I’m glad some people already added church to this list. They demand that you give 10% of your gross income, plus expect money in the collection plate at every service for general and love offering, plus expect you to support every fundraiser . . . let’s not forget the “roof or building” fundraisers that never result in a repaired roof or improved building.

On the flip side, Anonymous, who is really forcing Black people to do all that? When I wrote “5 Reasons Black Women Can’t Save Money,” one of my points was that we can’t say “No.” Many will give to the point of self-deprivation and for some reason take the stance that this is the noble thing to do (the comments prove it). But, for the life of me I can’t understand why of all the verses in the Bible that relate to money and wealth, people want to glorify the parts about being poor. How can you truly be this giver you are called to be if you’re riddled with debt and barely making it yourself?

I’m not saying that everyone’s destiny is to be Bill Gates rich, but if you believe in the Bible shouldn’t your aim be to leave an inheritance for your children’s children? How can you do that when you won’t plan well enough to take care of yourself in the present, much less the future? Leaving the present economy out of the picture, understand that being broke is a state of temporary circumstance; being poor is a state of mind!
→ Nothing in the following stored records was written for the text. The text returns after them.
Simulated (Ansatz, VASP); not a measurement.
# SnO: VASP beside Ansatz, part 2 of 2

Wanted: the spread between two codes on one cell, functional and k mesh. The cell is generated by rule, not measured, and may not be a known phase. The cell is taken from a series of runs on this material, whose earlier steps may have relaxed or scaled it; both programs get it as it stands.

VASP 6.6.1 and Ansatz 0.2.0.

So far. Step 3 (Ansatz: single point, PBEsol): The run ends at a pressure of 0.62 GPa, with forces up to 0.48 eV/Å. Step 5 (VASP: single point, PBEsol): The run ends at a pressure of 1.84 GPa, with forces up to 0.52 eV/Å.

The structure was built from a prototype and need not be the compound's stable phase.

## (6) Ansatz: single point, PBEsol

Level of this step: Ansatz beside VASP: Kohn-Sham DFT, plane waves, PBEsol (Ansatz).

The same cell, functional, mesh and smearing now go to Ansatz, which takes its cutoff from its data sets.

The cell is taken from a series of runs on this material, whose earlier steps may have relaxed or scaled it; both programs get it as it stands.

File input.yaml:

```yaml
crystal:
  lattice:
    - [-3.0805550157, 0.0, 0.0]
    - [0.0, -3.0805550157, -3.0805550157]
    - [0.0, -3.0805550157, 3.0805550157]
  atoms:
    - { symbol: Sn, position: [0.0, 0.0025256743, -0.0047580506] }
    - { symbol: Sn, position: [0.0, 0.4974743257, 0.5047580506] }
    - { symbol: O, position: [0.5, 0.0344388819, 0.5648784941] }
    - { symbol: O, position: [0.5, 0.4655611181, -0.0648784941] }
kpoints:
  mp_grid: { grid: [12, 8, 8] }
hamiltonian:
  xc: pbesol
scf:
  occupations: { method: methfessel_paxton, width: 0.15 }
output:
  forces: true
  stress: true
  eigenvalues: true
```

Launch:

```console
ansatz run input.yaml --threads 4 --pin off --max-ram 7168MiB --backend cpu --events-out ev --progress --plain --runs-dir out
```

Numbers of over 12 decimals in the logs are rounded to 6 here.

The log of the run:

After watching Soledad O’Brien’s, “Black In America: Almighty Debt” last year, I wrote that people “use the church as an excuse to be stupid.” Harsh? Yes. But, unfortunately very true. I get tired of hearing people who live beyond their means say, “I tithe, so God will provide.” Tithing is not an excuse for poor money management. Don’t pick and choose the parts of the Bible you like for convenience. There are hundreds, if not thousands of verses which relate to money and none of them involve tithing being a valid rationale for over spending, under saving and not educating yourself on financial matters.

Other commenters said that there is too much information available out there for people to keep falling prey to the same financial pitfalls and then blaming everyone else. Wouldn’t that be the same with the church then?